S3 Datastore too many requests that causes increasing AWS costs

Hello,

I currently use GitHub - ipfs/go-ds-s3: An s3 datastore implementation as the datastore for my IPFS. But there are too many requests (HeadObject requests) to the s3 bucket that results in significantly increasing in costs.

As I look at the code of go-ds-s3, it seems to come from the function GetSize (go-ds-s3/s3.go at master · ipfs/go-ds-s3 · GitHub).

Any advice on this? Can we configure the frequency of this routine?

And in the worst case, we may need to no longer use s3 as datastore. So i am looking for an tutorial on how to migrate the data from s3 to local machine.

Many thanks!

Take a look at Filebase - S3-Compatible, Edge-Caching and at a fraction of the cost of the other pinning services out there.

5GB always free - one month 5TB trial with code “IPFS”

1 Like

Sorry for mentioning you @hector, but do you have any idea on this? About how to decrease the number of requests to S3 or migrating data from s3 to local machines (flatfs datastore).

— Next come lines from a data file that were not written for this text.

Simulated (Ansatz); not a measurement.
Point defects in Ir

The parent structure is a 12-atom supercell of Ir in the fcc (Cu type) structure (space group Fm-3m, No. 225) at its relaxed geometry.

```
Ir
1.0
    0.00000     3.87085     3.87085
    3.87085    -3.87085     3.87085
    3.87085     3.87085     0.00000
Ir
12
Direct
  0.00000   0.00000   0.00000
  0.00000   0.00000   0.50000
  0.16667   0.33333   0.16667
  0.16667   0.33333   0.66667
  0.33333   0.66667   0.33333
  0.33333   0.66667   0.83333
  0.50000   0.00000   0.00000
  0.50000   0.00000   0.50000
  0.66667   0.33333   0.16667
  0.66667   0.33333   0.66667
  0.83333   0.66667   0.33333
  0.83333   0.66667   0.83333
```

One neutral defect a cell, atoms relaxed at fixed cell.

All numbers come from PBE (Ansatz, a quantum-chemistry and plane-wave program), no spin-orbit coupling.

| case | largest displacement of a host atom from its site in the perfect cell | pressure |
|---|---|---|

Here is my current datastore_spec

{"mounts":[{"bucket":"bucket-name","mountpoint":"/blocks","region":"us-east-1","rootDirectory":"bucketdirectory"},{"mountpoint":"/","path":"datastore","type":"levelds"}],"type":"mount"}

I want to change it into

{"mounts":[{"mountpoint":"/blocks","path":"blocks","shardFunc":"/repo/flatfs/shard/v1/next-to-last/2","type":"flatfs"},{"mountpoint":"/","path":"datastore","type":"levelds"}],"type":"mount"}

Notes: we also use ipfs cluster along with ipfs so please advice if anything else needs to be done

I think datastore.Has() is implemented via GetSize().

If I’m not mistaken however, usually the response to such requests should be cached. Increasing the sizes of the cache might be one way to reduce them:

(unfortunately only bloom filter size is configurable).

Otherwise, if the requests are very random for very random keys there is not much to do other than not using S3. If nodes are meant to provide content publicly, they need to check if they have it when requested.

1 Like

I’ve tested the ipfs and s3 as datastore loosely following A (loosely written) Guide to Hosting an IPFS Node on AWS - Developers - Fission Talk and I had the 2 GB of data added to the node which produced a lot of requests. The node had a single bootstrap node connected to the internet.

The point of the screenshot is not the price, it is about the number of requests that happened in just a few hours of usage. This is a solid base to calculate the potential cost of the real-world example. Maybe @filebase can send real-world screenshot of their usage.